We Germans leave behind two billion plastic bags, three billion disposable cups, 40 billion straws and 16.4 billion disposable bottles every year. 16% of this is not recycled here, but exported, reports the German Environmental Aid. Some 5,000 kilometres away at the coast of Ghana, the waves of the South Atlantic roll on sand and plastic waste. In the West African sun, they glow in all the colours of the rainbow - plastic bags, disposable cups and straws. But what can be done about it? Christian Sigmund also asked himself this question and founded the company Wildplastic together with six others. The company's goal is to bring the plastic scattered in the wild all over the planet back into a cycle of use.

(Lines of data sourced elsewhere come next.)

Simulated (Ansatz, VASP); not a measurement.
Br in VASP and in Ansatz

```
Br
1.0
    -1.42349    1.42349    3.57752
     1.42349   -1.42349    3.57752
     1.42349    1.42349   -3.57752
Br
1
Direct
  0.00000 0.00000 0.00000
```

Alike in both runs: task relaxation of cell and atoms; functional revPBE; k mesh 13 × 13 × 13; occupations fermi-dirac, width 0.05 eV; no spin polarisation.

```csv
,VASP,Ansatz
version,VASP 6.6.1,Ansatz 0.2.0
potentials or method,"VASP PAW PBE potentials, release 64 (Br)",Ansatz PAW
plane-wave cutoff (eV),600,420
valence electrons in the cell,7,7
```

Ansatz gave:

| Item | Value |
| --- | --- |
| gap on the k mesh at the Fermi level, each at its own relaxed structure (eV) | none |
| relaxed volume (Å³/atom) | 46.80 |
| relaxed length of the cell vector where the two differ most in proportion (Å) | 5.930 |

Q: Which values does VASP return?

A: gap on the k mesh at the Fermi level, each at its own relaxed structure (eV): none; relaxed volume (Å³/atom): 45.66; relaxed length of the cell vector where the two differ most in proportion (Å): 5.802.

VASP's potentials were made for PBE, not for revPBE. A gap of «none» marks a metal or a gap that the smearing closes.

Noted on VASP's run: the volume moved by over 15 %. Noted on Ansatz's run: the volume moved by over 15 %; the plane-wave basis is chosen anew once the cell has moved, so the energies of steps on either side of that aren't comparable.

While some types of plastic are easily recyclable, others are much more difficult. Film plastic in particular, known as LDPE in technical jargon, is hardly recycled at all. Just 5% of the bags and six-pack carriers produced were recycled in 2017. That's why Wildplastic decided to start doing this in 2018. Once the idea was there, the company was founded in 2019 and things really took off in 2020.
At the beginning, there was a proof of concept. For this, Wildplastic bought plastic waste from Haiti. On the small island nation in the Caribbean, water is largely drunk from disposable drinking bags. Once empty, these are rubbish and there is no local structure to recycle it. By bringing this plastic waste to Europe, the drinking bags could be reprocessed into plastic granulate in the first step. Wildplastic then used them to make a rubbish bag. "It still looked very wild, - milky and still imperfect, but it was tear-resistant and had excellent material quality. For us, that was proof that it was possible and that we could take it to the next level" says Christian.
The next stage was then to expand on this idea. The Wildplastic team looked for partners in the global south to collect plastic, European companies to recycle it and ways to bring it back into circulation here. They have since found all of this and started a new cycle. In regions like West Africa and Southeast Asia, organisations collect the wild film plastic and fill containers with it. The material is then shipped across the sea to Portugal on behalf of Wildplastic, where almost 90% of the container contents are reprocessed into granulate. From the Iberian Peninsula, the plastic continues overland to producers in Central Europe to be made into bin liners or transport bags. These then end up back with the consumers.
Shipping plastic halfway around the world, does that make sense?
This is the question that the Wildplastic team also asked themselves at the beginning. Their answer is a scientific one. "We set up a life cycle assessment and compared the product with those that currently exist, some of which are made of new plastic", tells Christian, "The result was then that a rubbish bag made of wild plastic saves up to 70% CO2, despite all the ways compared to new plastic."
In the future, Wildplastic wants to find partners from even more countries to collect waste. When selecting countries, the startup focuses on the information provided by the UN Environment Programme on which regions of the world have particularly high levels of unmanaged or mismanaged waste. Therefore, the main focus is currently on Ghana, Nigeria, India, Indonesia and Kambodscha. Areas where, according to Christian, up to 80% of the waste is not recycled properly. In the future, the catchment area for wild plastics is expected to grow, because the market for it is there. "The demand for plastic is increasing year on year unfortunately", explains Christian, "In the last 12 months, the price of plastic per kilo has doubled in some cases. For us, that means if we can effectively save plastic from the environment, there's a market for it."
So far, the startup has, according to its own statements, brought 147.471 KG of wild plastic back into circulation since its inception. The next goal for 2023 is to recycle 1.000 tonnes in a year. This should also supply the company's largest partner, the German E-Commerce company Otto, among others. The recycled plastic is currently used to make just under 50% of the mail-order bags for Otto, in addition to the bin liners, and the aim is for this figure to rise to 100% in the future.